Italy Cut to One Step Above Junk by Moody's in Wake of Bond Rout
(Bloomberg) -- Italy’s credit rating was cut by Moody’s Investors Service to one level above junk on concerns about the nation’s fiscal strength and the stalling of plans for structural reform.
The credit score was lowered one level to Baa3 and the outlook was shifted to stable. The move comes amid growing tensions about the country’s budget situation which has helped fuel a sell-off in local debt. Italian bonds plunged this week amid a tussle with European Union officials over its draft budgetary plan and the execution of a debt-exchange operation, with the yield premium for Italian debt over German bonds climbing to levels unseen since 2013.
There has been a “material shift in fiscal strategy, with significantly higher budget deficits planned for the coming three years compared to earlier expectations,” Moody’s said. The assessor noted that the country’s public debt will remain around 130 percent of gross domestic product, “a level that makes Italy vulnerable to future domestic or externally-sourced shocks, in particular to weaker economic growth.”
It also said that while the government’s economic plans are supportive of growth in the near term they don’t amount to a coherent program of reforms “that will lift Italy’s mediocre growth performance on a sustained basis.”
The euro maintained its Friday gains following the announcement, ending the New York trading day up 0.5 percent at $1.1514. Italian bonds were closed at the time of the announcement.
The sell-off in bonds took the yield on 10-year Italian notes as high as 3.81 percent on Friday, although the rate ended the day at 3.48 percent after comments from the European Union’s Pierre Moscovici noting that officials in Brussels are sensitive to Italy’s political pressures. Officials earlier this week said Italy’s draft budgetary represents “an obvious significant deviation” from EU rules.
The stable rating outlook from Moody’s reflects the broadly balanced risks at the Baa3 rating level, the company said, noting that Italy still exhibits important credit strengths that balance its weakening fiscal prospects.
Italy’s fiscal targets, coupled with recent tensions within the five-month-old governing coalition over a tax amnesty proposal, have fueled skepticism about the viability of the government’s policies and their impact on the economy. The government targets growth of 1.5 percent in 2019, followed by 1.6 percent and 1.4 percent in the following years. By comparison, the median in Bloomberg’s latest survey is for an expansion of no more than 1.1 percent.

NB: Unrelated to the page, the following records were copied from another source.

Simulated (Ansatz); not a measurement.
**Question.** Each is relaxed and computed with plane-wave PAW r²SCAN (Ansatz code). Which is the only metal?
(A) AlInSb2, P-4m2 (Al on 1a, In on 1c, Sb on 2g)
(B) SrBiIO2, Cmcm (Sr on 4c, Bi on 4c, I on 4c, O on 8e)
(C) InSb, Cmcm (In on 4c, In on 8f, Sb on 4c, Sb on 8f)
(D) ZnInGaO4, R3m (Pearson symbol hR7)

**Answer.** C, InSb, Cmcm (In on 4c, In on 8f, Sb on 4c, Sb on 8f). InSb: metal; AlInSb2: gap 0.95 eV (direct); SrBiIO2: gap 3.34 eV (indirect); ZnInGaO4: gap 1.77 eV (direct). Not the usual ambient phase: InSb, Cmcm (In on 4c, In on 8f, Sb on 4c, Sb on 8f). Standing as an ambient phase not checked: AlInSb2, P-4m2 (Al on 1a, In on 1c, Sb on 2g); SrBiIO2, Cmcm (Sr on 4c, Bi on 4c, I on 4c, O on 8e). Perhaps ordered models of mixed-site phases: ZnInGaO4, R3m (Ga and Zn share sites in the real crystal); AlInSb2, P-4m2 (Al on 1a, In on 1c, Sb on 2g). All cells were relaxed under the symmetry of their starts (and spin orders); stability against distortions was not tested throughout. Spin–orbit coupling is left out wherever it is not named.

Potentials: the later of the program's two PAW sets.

EU officials have long signaled it will be difficult for the commission not to reject Italy’s spending plans if the government’s targets remained unchanged, as both the 2019 deficit target at 2.4 percent of output and the so-called structural deficit exceed EU limits. The Commission has demanded smaller gaps for Italy to bring down its debt load, which totals 2.3 trillion euros ($2.7 trillion) in absolute terms and which as a proportion of GDP is the second highest in the euro area, after Greece.
In August, Moody’s extended a review of Italy’s credit rating, saying it needed to get “better visibility” on the government’s fiscal path and reform agenda. It said Friday that it expects higher deficits than the government, at around 2.5 percent of GDP in each of the coming three years.
S&P Global Ratings, which rates Italy two notches above junk, is due to review the country’s ratings Oct. 26. In August Fitch changed the nation’s outlook to negative from stable, while maintaining its foreign long-term credit rating in a decision that was applauded by the Italian government and cited as proof of the credibility of its economic program.